Pittsburgh Mayor Bill Peduto’s ever more bizarre “my green way or the highway” mentality has drawn rebukes from prominent government and civic leaders. Now, a prominent corporate leader has joined them.
Allegheny County Chief Executive Rich Fitzgerald and Stefani Pashman, head of the Allegheny Conference of Community Development, were quick to distance themselves from Peduto’s call for a moratorium on any additional petrochemical facilities in Greater Pittsburgh.
Myriad labor leaders, of course, also have joined the chorus.
Peduto likes to think his newfound shooting-from-the-hip style is necessarily stirring a pot that few want to see disturbed. But, in reality, the more he shoots his mouth off with nonsensical public policy prescriptions, the more he keeps shooting himself in the foot.
Now, the head of PNC Bank is taking the mayor to task for his criticism that local businesses have not adopted the United Nations’ 17 Sustainable Development Goals.

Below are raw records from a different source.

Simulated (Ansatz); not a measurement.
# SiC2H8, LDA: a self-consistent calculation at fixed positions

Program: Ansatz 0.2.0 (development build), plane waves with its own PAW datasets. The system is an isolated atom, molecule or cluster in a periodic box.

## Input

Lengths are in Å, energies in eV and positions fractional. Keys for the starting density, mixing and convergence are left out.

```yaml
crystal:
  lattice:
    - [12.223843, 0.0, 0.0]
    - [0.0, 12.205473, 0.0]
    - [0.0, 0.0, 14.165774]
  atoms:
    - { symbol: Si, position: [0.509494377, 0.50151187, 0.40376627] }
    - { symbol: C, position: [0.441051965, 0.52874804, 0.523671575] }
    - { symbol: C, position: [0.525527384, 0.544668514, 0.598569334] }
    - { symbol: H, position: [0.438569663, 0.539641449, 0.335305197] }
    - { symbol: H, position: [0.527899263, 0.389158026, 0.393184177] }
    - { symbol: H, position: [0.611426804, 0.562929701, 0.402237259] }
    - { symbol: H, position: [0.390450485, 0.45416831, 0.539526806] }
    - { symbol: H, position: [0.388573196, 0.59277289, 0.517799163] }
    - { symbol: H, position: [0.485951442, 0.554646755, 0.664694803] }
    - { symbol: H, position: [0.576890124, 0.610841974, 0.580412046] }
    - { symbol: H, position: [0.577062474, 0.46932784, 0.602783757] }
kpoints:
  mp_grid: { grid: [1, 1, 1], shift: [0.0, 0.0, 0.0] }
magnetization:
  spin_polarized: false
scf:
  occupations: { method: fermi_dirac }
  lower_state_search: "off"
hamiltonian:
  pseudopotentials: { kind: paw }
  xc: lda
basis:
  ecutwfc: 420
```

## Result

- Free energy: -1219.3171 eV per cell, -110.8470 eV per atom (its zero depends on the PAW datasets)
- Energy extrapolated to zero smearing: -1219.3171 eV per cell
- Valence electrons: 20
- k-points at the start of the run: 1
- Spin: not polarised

In a Friday op-ed in the Pittsburgh Post-Gazette, Bill Demchak says Peduto ignores the facts and history, is “tone-deaf” to reality and “denigrates” companies responsible for investing in economic growth strategies.
Hear! Hear!
Indeed, the Demchak commentary is heavy – very heavy – on green-weenie-ism, the “progressive” public policy correctness of the day. And, lest we forget, PNC’s “commitment” to Pittsburgh has been heavily financed by taxpayers.
Nonetheless, Demchak’s comments further scotch the notion that Peduto is some kind of “visionary.” But they do help to affirm the growing belief that he’s become nothing more than a self-celebrated quack-a-doodle.
And quack-a-doodle-ism certainly is anathema to sound public policy.